How to Parse Hidden HTML With Selenium Headless Mode and Deploy it to Heroku

Ever wondered how you scrape hidden (or JS generated) HTML? Selenium is your friend. Ever wondered how to run it without a browser popping up? Use headless mode. How would you run it remotely? Use Heroku. And how about autoposting to Slack and Twitter?

With the right libraries and API setup little code is needed. In this 10 step guide I will show you how to build a Packt Free Learning Notifier which will accomplish all these tasks. Ready to learn some nice automation skills in Python?

Part I. the parser

1. Setup

Packt has this awesome Free Learning campaign: a free ebook a day. It even includes video these days. Thank you Packt!

We had a nice daily notification posting into our Slack #books channel, until it started posting empty messages. Oops!

The page still works:

page works

However looking at the HTML it changed:

page works

2. Where is the HTML?!

… wait that title string surely was on the page, no? Let’s do an inspect:

page works

Let’s look for the class:

page works

OK is this content generated by JS? I verified our Packt PyTweet BeautifulSoup code and indeed it came up empty. But wait what was that testing tool I played with the other day?

3. Selenium to the rescue

Selenium seemed to have no issues finding these “hidden” CSS classes!

What follows are snippets to keep the flow of the post, you can find the complete code/repo here …

driver.get(PACKT_FREE_LEARNING)

find_class = driver.find_element_by_class_name

title = find_class('product__title').text
author = find_class('product__author').text
pub_date = find_class('product__publication-date').text
timer = find_class('countdown__title').text.splitlines()[-1]

driver.quit()

book = Book(title, author, pub_date, _get_expired(timer))
return _create_update(book)

Book is a namedtuple I populate with my findings. Easy enough! But I inmediately thought about:

Scaling: how to post this valuable info to social media – bear with me …
Deployment: I don’t want to run this manually every morning, how to automate this, and therefore: how to run Selenium remotely?!

4. Adding headless mode

This led me to Selenium’s headless mode. This is pretty easy to configure using Selenium’s Options object (as imported from selenium.webdriver.chrome.options):

options = Options()
options.add_argument("--headless")
options.binary_location = GOOGLE_CHROME_BIN
options.add_argument('--disable-gpu')
options.add_argument('--no-sandbox')

GOOGLE_CHROME_BIN is defined as an environment variable, because it will be different according to the env we run our script in. More on this in a bit.

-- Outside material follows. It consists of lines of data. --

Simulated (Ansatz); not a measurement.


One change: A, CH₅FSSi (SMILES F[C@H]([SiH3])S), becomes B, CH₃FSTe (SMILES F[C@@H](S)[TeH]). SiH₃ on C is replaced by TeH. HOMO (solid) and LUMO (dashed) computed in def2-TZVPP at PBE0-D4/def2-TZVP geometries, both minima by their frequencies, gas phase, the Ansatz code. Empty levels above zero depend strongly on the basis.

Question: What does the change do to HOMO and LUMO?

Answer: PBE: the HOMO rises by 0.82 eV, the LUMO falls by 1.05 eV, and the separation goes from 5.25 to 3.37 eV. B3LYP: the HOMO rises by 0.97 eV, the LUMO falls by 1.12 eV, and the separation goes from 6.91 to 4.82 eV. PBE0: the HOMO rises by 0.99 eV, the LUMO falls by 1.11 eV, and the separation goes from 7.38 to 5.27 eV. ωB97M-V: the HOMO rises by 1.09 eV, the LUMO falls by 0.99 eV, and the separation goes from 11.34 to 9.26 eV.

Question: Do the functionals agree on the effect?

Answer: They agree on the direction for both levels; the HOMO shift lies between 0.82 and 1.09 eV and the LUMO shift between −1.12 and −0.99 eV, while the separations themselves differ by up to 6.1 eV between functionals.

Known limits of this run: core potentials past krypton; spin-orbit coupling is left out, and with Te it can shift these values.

There is quite a bit more to it and thankfully I found Emanoeli M’s Stack Overflow thread which pointed me in the right direction.

5. Deploy to Heroku part I – adding buildpacks

First I deployed the script to Heroku using its Git procedure, basically:

make sure you have Heroku CLI installed
create an app: heroku create
push to new remote: git push heroku master
try to run the script: heroku run bash -> $ python packt.py

This of course failed because the new app sandbox could not locate the chromedriver. I naively thought that was the only requirement, but you actually also need the Chrome browser. This meant getting familiar with Heroku’s buildpacks!

The default buildpack Heroku auto-detected was the Python one, good.

Here are the commands to add the chromedriver and Chrome. Note that heroku-buildpack-xvfb-google-chrome (from the SO thread) gave me some compatibility issues so I ended up using heroku-buildpack-google-chrome!

$ heroku create --buildpack https://github.com/heroku/heroku-buildpack-chromedriver.git
$ heroku buildpacks:add heroku/chromedriver

And:

$ heroku create --buildpack https://github.com/heroku/heroku-buildpack-google-chrome
$ heroku buildpacks:add heroku/google-chrome

(see all Heroku’s buildpacks here)

So I ended up with 3 buildpacks!

I ended up with 3 buildpacks

(ignore secure-beach, I was playing around …)

And upon the next git push heroku master it got really busy installing Chrome 🙂

installing Chrome

That in and by itself was still not enough:

path not found

6. Deploy to Heroku part II – setting env variables

To let Selenium know where to find the chromedriver and Chrome binaries, I had to define 2 environment variables. Compare how they look locally (to isolate them, I set them in my venv/bin/activate script):

export CHROME_DRIVER=/Users/bbelderbos/bin/chromedriver
export GOOGLE_CHROME_BIN="/Applications/Google Chrome.app/Contents/MacOS/Google Chrome"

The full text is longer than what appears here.